The Bars that Block Understanding
One of my biggest regrets is not learning the language of my race. As a second-generation Vietnamese American, many of my living, older relatives within my family can only mostly speak Vietnamese. For that reason, my communication with loved ones, such as my grandparents, has, at best, been ambiguous, while my understanding, blocked. Once I became more aware of the communication problem, I realized that the language barrier had silenced my relationship with my loved ones, disconnecting me from my own origin.
The language barrier is not just my issue but a macro issue that blocks humanity from understanding one another. There are around 6,500 foreign languages, so without a doubt, no human can communicate with every human in the world without a translator’s help. However, to say that humanity should get rid of the languages that don’t even make up one percent of the population is ethically wrong. Forcing others to abandon their language is akin to asking them to abandon their origin, which in itself is egocentrically evil. But then, how can humanity communicate with one another if people aren’t willing to abandon their own language out of their own violation or force others to do so for them? Well, the answer is we never will understand one another fully, but we will keep trying. Despite knowing that my relative will most likely not be around in a few more years, I still desire the opportunity to learn Vietnamese. Pointless it may objectively be, but it is something that is significantly meaningful to me as it can unsilent my relations by breaking through the bars that block understanding with my loved ones. From understanding how vital a foreign language was to me, I understood why forcing others to abandon their primary language is ethically wrong. How can I ask others to give up something meaningful to them when I refuse to do so in return?

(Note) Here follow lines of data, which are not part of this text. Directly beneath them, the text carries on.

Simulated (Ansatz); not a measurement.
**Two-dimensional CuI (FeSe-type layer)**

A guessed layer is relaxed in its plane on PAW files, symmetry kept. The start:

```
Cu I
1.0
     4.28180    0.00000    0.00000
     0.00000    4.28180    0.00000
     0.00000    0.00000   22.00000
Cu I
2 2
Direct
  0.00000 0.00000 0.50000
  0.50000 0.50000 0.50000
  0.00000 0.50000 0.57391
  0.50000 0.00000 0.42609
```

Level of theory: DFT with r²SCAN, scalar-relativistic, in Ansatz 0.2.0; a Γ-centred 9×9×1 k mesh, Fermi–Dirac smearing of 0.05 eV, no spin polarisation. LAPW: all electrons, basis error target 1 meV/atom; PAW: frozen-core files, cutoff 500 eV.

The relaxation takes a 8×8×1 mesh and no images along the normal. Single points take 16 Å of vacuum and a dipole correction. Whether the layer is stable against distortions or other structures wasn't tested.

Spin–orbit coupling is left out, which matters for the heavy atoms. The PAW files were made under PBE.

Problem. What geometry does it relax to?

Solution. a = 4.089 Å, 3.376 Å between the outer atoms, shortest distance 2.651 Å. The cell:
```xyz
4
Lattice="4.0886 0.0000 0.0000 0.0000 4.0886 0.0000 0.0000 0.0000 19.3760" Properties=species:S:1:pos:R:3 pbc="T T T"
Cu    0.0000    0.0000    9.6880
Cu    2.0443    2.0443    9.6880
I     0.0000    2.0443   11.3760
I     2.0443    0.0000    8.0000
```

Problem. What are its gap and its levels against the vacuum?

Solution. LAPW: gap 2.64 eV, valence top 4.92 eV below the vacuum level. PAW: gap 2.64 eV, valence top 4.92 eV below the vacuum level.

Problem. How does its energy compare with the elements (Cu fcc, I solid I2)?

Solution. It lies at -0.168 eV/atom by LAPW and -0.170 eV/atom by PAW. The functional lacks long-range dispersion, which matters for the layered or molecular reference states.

Although there might not be an exact way to overcome the language barrier, there is a reason why humanity should keep every 6,500 foreign languages. Despite languages possessing words with the same definition, such as “biblioteca” and “library,” they are unique as their intent could still get lost when translated. That is because the intent is affected by a language’s syntax. “How to Tame A Wild Tongue,” by Gloria Anzaldua, is a perfect example of why languages, even if translated, wouldn’t hold the same meaning. Anzaldua uses a mix of Spanish and English in her book, explaining how the U.S. society treats people differently based on how well they know how to speak “American.” The issue with this is that “American” isn’t a language, instead a restriction based on a specific syntax that English speakers in America follow. So, if English speakers in America are restricted to speaking “American,” how can they expect non-English speakers to switch? Do they believe foreign speakers want their tongue to be tamed inside the cage created by another language that only allows for one syntactic expression? It’s impossible for someone to truly convey their intent as no language has an infinite amount of syntaxes. However, that is why having multiple languages is great because, just like Anzaldua’s decision to mix between English and Spanish, some languages have the advantage over others when it comes to being syntactically structured for specific intent. Every language has its syntactic restrictions and abilities that make it impossible to translate without losing parts of the intent.
How to Tame a Wild Tongue, by Gloria Anzaldua, 1987, pp. 75–86.